Because tensor algebra has equivalence, the equivalent transformation conforming to the transformation rule set does not change the overall equivalence of the tensor program. Thus, searching in the search space may obtain a plurality of intermediate representations equivalent to the initial intermediate representation.

Optionally, operation S202 further includes: based on a maximum search depth, a search is performed in the search space to determine a plurality of equivalent intermediate representations equivalent to the intermediate representation. Where the maximum search depth refers to the number of steps taken from the initial intermediate representation to an equivalent intermediate representation. When the search reaches the maximum search depth, stopping the search, and judging whether the intermediate representation equivalent to the initial intermediate representation exists or not, so that resource waste and efficiency reduction caused by too deep search can be avoided.

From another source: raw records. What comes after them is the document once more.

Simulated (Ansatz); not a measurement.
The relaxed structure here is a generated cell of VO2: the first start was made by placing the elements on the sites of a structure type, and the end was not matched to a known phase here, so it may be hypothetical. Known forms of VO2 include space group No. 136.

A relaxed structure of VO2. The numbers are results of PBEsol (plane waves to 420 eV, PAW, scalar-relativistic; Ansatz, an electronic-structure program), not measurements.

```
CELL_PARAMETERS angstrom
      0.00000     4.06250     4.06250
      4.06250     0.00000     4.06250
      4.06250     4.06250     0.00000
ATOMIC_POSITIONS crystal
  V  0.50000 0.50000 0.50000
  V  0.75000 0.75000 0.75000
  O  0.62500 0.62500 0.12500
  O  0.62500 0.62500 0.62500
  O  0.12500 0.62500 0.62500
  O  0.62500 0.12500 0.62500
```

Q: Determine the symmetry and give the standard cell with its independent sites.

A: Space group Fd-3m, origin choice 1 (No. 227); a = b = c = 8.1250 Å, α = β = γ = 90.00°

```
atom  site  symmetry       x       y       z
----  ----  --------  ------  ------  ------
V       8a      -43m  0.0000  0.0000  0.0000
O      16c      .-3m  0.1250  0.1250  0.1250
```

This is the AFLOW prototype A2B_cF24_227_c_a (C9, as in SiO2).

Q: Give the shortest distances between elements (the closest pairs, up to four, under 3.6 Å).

Next, in operation S203, a target intermediate representation is determined using the plurality of equivalent intermediate representations based on a distance between an intermediate representation of a preset operator and the equivalent intermediate representation. As described above, operation S203 may alternatively be performed by the distance guidance search sub-module described above.

Alternatively, in operation S202 described above, a number of equivalent intermediate representations may be obtained. These equivalent intermediate representations are not necessarily capable of being compiled into better performing executable code. If these equivalent intermediate representations are compiled one-by-one into executable code, then comparing the computational performance of these executable codes wastes a significant amount of computational resources and time. Therefore, it is necessary to select an equivalent intermediate representation capable of causing the computational performance of the executable code to be improved as a target intermediate representation in operation S203. For this reason, it is desirable to devise efficient search methods to achieve fast finding target intermediate representations that can be compiled into efficient executable code.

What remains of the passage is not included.